I’ll bite your fingernails too

I am going to a writer’s workshop and I feel like an impostor.  I once went to a lecture at a podiatry conference and it didn’t trouble me in the least that I was not a podiatrist.  I didn’t terrorize myself with thoughts like, “What if they ask me where I stand on custom versus over-the-counter orthotics?” or “How many plantar fascia releases have you done?”  And it should have troubled me because there are rules about who can call themselves a podiatrist, but there are no rules about who can call themselves a writer.  And yet, I feel like I do not belong at the writer’s conference.  I’m sure everyone who will be there is a “real” writer of one sort or another, whether of books, a syndicated column, a Huffington Post blog, or a blog of their own.  I am not even a “real” writer in my own imagination.  This is what I picture when I think of a real writer:

  • A real writer is up at 5 or 6 am everyday and sits down with a cup of coffee–no, tea–in front of a computer in a lovely room she (shockingly enough) calls her “Writing Room”. The morning sun casts an orange glow through the bay windows.  There is a window seat where she sometimes sits, looking out at the sandy beach, lost in thought as characters reveal themselves to her imagination.

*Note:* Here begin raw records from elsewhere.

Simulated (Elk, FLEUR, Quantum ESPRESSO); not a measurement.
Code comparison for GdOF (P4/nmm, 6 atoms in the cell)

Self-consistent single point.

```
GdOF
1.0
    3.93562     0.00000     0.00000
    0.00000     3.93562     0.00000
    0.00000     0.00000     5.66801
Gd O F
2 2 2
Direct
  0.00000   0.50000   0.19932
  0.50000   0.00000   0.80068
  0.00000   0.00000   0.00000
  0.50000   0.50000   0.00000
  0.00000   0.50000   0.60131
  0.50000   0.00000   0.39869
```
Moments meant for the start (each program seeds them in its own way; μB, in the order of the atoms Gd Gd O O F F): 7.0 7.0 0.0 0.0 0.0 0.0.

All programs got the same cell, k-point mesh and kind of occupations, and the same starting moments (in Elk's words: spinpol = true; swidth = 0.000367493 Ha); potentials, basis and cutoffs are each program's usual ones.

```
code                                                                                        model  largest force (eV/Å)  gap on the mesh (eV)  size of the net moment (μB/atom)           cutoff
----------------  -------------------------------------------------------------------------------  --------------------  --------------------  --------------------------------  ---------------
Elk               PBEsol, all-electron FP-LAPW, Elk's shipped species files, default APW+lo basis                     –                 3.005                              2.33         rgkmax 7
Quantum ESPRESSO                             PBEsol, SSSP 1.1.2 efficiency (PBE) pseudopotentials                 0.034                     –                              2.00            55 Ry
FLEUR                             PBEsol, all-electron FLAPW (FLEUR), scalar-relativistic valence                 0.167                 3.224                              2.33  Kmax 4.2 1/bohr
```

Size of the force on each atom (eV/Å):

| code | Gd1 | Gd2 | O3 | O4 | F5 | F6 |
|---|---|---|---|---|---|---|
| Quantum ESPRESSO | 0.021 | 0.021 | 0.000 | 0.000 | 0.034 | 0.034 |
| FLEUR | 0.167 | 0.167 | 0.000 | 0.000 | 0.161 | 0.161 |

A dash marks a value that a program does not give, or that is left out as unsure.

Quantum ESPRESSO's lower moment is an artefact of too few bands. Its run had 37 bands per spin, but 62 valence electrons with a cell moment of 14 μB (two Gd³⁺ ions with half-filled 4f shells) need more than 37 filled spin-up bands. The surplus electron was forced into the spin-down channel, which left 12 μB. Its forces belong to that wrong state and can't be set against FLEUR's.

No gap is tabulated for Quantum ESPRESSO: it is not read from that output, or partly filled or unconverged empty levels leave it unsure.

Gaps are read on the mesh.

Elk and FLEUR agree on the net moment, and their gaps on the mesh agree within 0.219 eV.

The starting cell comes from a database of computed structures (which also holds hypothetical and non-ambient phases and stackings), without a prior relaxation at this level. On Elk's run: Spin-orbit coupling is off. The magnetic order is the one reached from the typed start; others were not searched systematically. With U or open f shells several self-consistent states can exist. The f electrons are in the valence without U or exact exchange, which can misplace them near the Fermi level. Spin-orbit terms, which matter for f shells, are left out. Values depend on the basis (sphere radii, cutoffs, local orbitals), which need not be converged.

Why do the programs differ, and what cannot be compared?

  • Real writers submit and publish their writing.
  • They write books, or columns, or blogs (not just birthday cards for their kids).
  • They have an “agent”, although that’s not a requirement.
  • A real writer has a website.  That is a requirement.  And it has a clever name. They would do their due diligence and verify that there weren’t a few dozen others that sound nearly identical to theirs.  And if somehow, a fluke occurred and they didn’t realize there were already quite a few similar sounding websites, they would pay $18 to change the name of their website.  Because they are writers and writers can write a new website name.
  • Real writers know what to say to other real writers at a writers workshop.  They don’t have to worry that they’ll say, “Oh sorry, I left my small talker at home taking care of the kids, so I don’t know how to talk to you.”
  • Real writers will have identities around writing.  They will say, “I have been writing my whole life.  I remember writing even in fourth grade. I guess I was a story teller even then…” Whereas I’d say something like, “I have been writing sporadically my whole life, sometimes more, sometimes less, in relation to how much was assigned to me for homework. Under duress from a group of teachers, I once wrote 162 pages, for which I wasn’t paid one red cent.”  The real writers would look at me as though wondering whether to pursue this or not, but they’d slowly turn back to each other and ignore me.
  • (As an aside, always title your blog post before you start writing, especially after midnight.  I would be completely lost without the title of this post, calling to me like a Siren.)
  • About the fingernails…  Someone who is attending this writers’ conference wrote a blog post about how nervous she is about it.  She wonders whether she should get a manicure or whether people will misjudge her for her hoity toity manicure?  What if people don’t think she’s as funny in person as in writing?  Suddenly I see the silver lining in my situation!  She has to worry people will think she’s less funny in person than she is in her numerous books, blogs, etc., whereas I don’t have to worry about being less funny in person because no one has ever read one lousy thing I’ve written (and I have written plenty of lousy things). I feel so much better!  Also, while she of the “publications and press” is nervous and can’t decide if she should have a manicure.  I, of the “pub-only-under-duress and no press”, am nervous but have no fingernails.  I don’t have a thing to get manicured besides an errant cuticle that I will chew off shortly.  To help her out with her to-manicure-or-not-to-manicure problem, I will offer to bite her fingernails as well as mine.  I think that’s going to help her a lot, and will save me from having to make small talk.